I want to mention 5 things that I think have been important to that journey.

We started off by focusing on gender diversity and doing things that now seem dated but were actually quite challenging for the organisation. 

For example, we made a big push to facilitate part-time manager roles, to support flexible working and parental leave.  I am sure we can do better in the way we design jobs and tasks.  In fact I think employers in general can do a better job in designing jobs and tasks; it’s probably the key to addressing barriers to women in the labour force.  For my part, one of the things I’m keen to see is greater job-sharing.  It’s hard to organise but it is a way of addressing some of the challenges of part-time working.

A few years ago my executive leadership team decided to address the issue of unconscious bias which is the subtle foe of diversity and inclusion.  Without being aware, we can unconsciously exclude people that are different or seen as ‘outsiders’ who don’t ‘fit the mould’.  That means excluding different ideas, different perspectives and better understanding and promoting group think.  So ELT undertook unconscious bias training, as did our managers and, inevitably, we realised we all had our fair share of biases, conscious and unconscious. 

For example, my past – the places I grew up in, the schools I went to, the organisations I’ve worked in, the people I’ve spent time with – makes me a particular type.  You can’t undo that but you can recognise and address it.

One of the things we’ve done to address unconscious bias is through the use of blind applications in our recruitment practices.  We’ve reformed our graduate recruitment process to reduce unconscious bias and to expand the skills, experiences and qualifications that we value.  In particular we broadened our reach through school visits and engaging cultural groups on campuses.  And we introduced blind applications which redact personal information such as name, gender, location and school attended, to reduce unconscious bias within the selection process.

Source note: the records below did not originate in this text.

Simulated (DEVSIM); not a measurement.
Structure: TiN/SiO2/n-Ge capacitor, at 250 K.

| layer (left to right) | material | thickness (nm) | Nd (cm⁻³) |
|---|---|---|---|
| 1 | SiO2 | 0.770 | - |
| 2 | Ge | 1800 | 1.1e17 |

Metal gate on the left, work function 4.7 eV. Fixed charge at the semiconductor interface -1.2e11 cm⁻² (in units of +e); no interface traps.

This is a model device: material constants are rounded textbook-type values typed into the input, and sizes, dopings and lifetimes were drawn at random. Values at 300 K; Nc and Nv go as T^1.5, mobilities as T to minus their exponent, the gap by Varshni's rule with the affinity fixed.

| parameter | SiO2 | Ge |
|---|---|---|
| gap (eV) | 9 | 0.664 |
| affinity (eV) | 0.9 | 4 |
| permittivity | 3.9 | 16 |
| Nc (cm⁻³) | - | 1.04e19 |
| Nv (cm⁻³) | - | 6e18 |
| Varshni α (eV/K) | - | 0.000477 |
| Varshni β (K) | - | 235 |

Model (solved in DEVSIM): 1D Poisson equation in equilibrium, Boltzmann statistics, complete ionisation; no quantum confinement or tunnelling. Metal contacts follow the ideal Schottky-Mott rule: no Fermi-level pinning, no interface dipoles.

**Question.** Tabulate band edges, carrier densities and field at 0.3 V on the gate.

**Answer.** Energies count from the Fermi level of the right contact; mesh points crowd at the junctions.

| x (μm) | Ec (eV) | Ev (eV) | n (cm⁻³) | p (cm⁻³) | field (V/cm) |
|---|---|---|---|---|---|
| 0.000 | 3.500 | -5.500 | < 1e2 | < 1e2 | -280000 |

These changes are leading to change.  In 2007, our graduate intake was evenly split on gender, but 100% identified as NZ European.  The 2017 graduate cohort still has a 50/50 gender representation but it’s more diverse, with a little over one third identifying as being solely NZ European and the balance a mix or other ethnicities.  This greater diversity of talent – the leaders of the future – will strengthen us.  It makes sense to have the Treasury made up of people that not only have the intellectual horse-power to dig deep into complex issues but also have the ability to see, understand and solve them from a range of perspectives.

We’re also looking hard to ensure that we don’t just stop at ‘diversity’.  ‘Inclusion’ is the Siamese twin that translates diversity of thought and experience into insights which can be applied to our work.

Measuring inclusion is harder.  Ultimately it’ll be reflected in the strength of our advice.  But we’re looking to make sure our practices are inclusive and we’re using surveys to assess how well we’re doing.  At the moment, the results are positive: three quarters of Treasury people spoken to recently said that the Treasury was ‘invested’ (or more) in diversity and inclusion compared to a similar number saying we were just ‘interested’ in it a couple of years ago.  But we’re far from finished.  Ultimately, I want diversity and inclusion to be ‘embedded’.  We regularly commission such assessments to understand the progress we’re making and to hold ourselves to account. 

We also regularly track and report on the diversity of our workforce and our leadership team.   It’s essential if you want to understand where you are and where you want to get to.  We’re aiming to maintain at least a 40-60 percent gender balance in our leadership cohort, and to keep within a 45-55 percent range across the organisation as a whole.  At the last count, the Treasury’s people were 47 percent female and 53 percent male; the gender balance of people leader roles was 35.6 percent female and 64.4 percent male.

Unlike gender, our ethnic diversity is less representative of the population as a whole.  7.3 percent of our staff identify as Māori which compares to the 14 percent of people in the country who do so. 1.6 percent of our staff identify as Pasifika and 6.8 percent as Asian.  We’re aiming for our ethnicity representation to be within plus or minus 5 percentage points of the national working age population.

We’ve got gender and ethnic pay gaps and, like every other agency, we’re also looking at how we can reduce them.  Our gender pay gap has fallen over the last 10 years but rose again between 2015 and 2016.  At 22.9 percent, it’s a gap that I’m concerned about.  We’re looking to understand what’s driving it.  One explanation for the recent change is that we haven’t replaced the talented women in management roles who have left for bigger jobs with other talented women.  Our pipeline isn’t flowing consistently enough and we need to work out how to fix that.  And as for our ethnic pay gap, well I can’t tell you what that is as we don’t know, not reliably anyway.  In fact many agencies couldn’t tell you what their ethnic pay gap is.  It’s because we are limited by the data we collect.  We need to do better.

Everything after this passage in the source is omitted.